Israel & Palestine - No Peace Without Respect




People with strong religious beliefs at war all seem the same, whether Christian, Muslim or Jewish, unless you’re one of them. They all cite some version of God as their guiding light and interpret some element of scripture to justify their position, and all of them are blind to the reality of their double standards. I’m allowed to hurt you but you aren’t allowed to hurt me. It’s a kind of skewed entitlement. 

It’s easy to judge them and the world does. But anybody who is honest with themselves will admit that at some point in their lives they have been blind to their own unhealthy entitlement and unbalanced behavior.  In our civilized society, teachers violate pupils, parents take their anger out on their children and refuse to acknowledge it, businesspeople destroy the lives of anybody who gets in their way, priests and celebrities rape children.

It’s the same principle, I can do what I want but you don’t have the right to object. In many ways our civilization is just a veneer. We’re still savages, unwilling to pay the price of true civilization, which is understanding that all reactive and punishing behavior is about scared and threatened people. Who can’t settle themselves deep within and are unwilling to face their own abysmal fears and do something about them. 

Projecting their inner uncertainty onto the material world and people around them.  Using an interpretation of some higher authority to justify what they’re doing, and clinging to the ephemeral right and wrong that never resolved an argument or a life’s crisis or a war. That never generated love and never ever settled a person down deep within themselves.  

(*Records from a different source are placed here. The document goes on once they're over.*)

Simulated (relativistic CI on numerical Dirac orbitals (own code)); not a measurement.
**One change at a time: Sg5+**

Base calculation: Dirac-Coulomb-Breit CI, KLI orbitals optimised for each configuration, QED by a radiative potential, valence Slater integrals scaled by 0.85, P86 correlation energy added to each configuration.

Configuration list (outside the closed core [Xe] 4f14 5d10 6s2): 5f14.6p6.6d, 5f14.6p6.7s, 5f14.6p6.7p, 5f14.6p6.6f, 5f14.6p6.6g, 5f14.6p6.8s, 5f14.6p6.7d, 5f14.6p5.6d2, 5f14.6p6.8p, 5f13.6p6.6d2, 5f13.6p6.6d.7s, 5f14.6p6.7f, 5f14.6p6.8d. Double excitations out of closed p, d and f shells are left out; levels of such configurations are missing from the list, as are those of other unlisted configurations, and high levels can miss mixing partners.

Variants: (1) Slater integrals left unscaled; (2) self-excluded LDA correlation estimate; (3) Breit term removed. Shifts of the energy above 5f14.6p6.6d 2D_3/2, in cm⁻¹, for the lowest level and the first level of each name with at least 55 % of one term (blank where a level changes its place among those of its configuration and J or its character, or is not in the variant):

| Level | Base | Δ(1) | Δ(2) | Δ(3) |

It’s easy to look at Israel and Palestine and take sides on principles, tagging onto right and wrong. It’s easy to judge Netanyahu who believes he is civilized but behaves like a fundamentalist, and who doggedly refuses to let Palestine have its own turf. It’s also easy to rationalize his behavior in the face of missiles being launched at his country, as it is to rationalize Hamas’s actions in the face of Netanyahu refusing to budge. 

Or to judge Hamas for launching missiles indiscriminately. Or to make sweeping generalizations in either case, no matter which side of the right/wrong fence you stand. Harder is to step away and recognize that this is just about people who feel threatened. We have a tendency to forget that no matter what religion or race or nationality people are, they are affected by the same principles of cause and effect in human behavior.

Israel and Palestine need to get to a place where they can recognize each other’s humanity and say to each other “I see your vulnerability and I empathize with it because it matches my own. We’re both afraid. We’re both leading our own people towards destruction. So let us sit down and talk and listen.” Until they do right and wrong will rule and violence will continue to rape Israel and Palestine. Peace treaties will come and go, as one side or the other is bullied or cajoled into submission by other powers. 

But neither side will ever win and it won’t be about peace. It doesn’t matter who started the war. Somebody has to stop it. And you don’t beat bullying with more bullying. You beat it with respect.